To see Béla Lugosi onscreen in a starring role is, alas, to know you've already spotted the villain. But for the first few minutes of Bowery at Midnight, Béla puts up a good front as Karl Wagner, the kindly operator of a soup kitchen/flophouse. Wagner doesn't ask a lot of questions, or try to save anyone's soul...

...because his is already long gone. Wagner leads a double life, you see, as the mastermind behind a series of particularly brutal robberies -- and his associates have a nasty habit of ending up dead.

And that goes double if they get the bright idea of talking smack about him while he watches on his secret TV (which, to our great pleasure, Bowery at Midnight makes no attempt whatsoever to explain).

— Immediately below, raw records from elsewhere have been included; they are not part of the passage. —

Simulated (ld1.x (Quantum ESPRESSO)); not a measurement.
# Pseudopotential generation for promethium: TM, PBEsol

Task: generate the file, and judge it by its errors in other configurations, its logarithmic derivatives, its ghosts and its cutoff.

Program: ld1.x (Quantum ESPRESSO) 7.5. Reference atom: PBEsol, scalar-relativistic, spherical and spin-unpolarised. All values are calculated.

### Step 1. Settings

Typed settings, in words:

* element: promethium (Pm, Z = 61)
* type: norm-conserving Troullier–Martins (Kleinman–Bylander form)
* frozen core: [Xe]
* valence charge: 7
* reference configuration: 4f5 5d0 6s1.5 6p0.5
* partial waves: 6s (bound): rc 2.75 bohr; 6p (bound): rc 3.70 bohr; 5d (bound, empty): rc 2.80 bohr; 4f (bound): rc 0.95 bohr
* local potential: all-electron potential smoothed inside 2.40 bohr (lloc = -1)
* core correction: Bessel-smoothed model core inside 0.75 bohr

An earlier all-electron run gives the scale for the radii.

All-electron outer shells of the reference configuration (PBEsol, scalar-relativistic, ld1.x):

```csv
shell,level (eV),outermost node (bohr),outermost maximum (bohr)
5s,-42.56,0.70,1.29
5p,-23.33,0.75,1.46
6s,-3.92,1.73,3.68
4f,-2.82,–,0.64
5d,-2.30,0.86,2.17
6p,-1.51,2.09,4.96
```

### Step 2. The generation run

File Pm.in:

Did we say Wagner leads a double life? Well, it's really more of a triple life --

-- for, by day, he's Professor Brenner, noted criminologist and devoted husband. While his criminal associates know that Wagner has a dark side, no one knows that Brenner is Wagner -- and he means to keep it that way.

Wagner/Brenner makes for a refreshingly evil character, and a part tailor-made for Lugosi. He has no compunction about killing anyone, and we mean anyone, who gets in his way. The movie's body count is impressively high, and as another site notes, it quickly establishes that any character can die at any time -- something that puts us in a completely different headspace, so to speak, from the usual "everything's OK in the end and only the bad guys get it" fare.

Of course there has to be an infusion of spunk somewhere along the line, right? And Bowery is no exception, though it distributes its moxie more or less evenly between Wagner's assistant Judy (Wanda McKay), a nurse who knows nothing of her boss's dark side --

-- and her wealthy boyfriend Richard (John Archer), who -- quelle coincidence! -- is taking Brenner's criminology class. Annoyed and offended by Judy's long nights in the Bowery, Richard decides to scope things out for himself. This is not one of his better ideas.

Bowery suffers from a mild case of One Subplot Too Many, though other writers have overlooked one possible motivation for its bizarrely tacked-on zombie theme. Let's put it this way: if zombification is fully reversible, you can off as many people as you want without violating the Hays code.

Now, a very important warning: at approximately 55:41 into Mill Creek's print of Bowery at Midnight, the viewer is hit out of nowhere with an ear-splittingly loud noise (probably feedback of some kind) in one channel.

It's far louder than the surrounding audio, sounds like a cross between a siren and a Slinky from hell, and is more than capable of blowing out your speaker if you've got the volume turned up (and who doesn't when trying to make out the dialogue on these Mill Creek DVDs?). If you're listening on headphones, it could certainly cause hearing damage.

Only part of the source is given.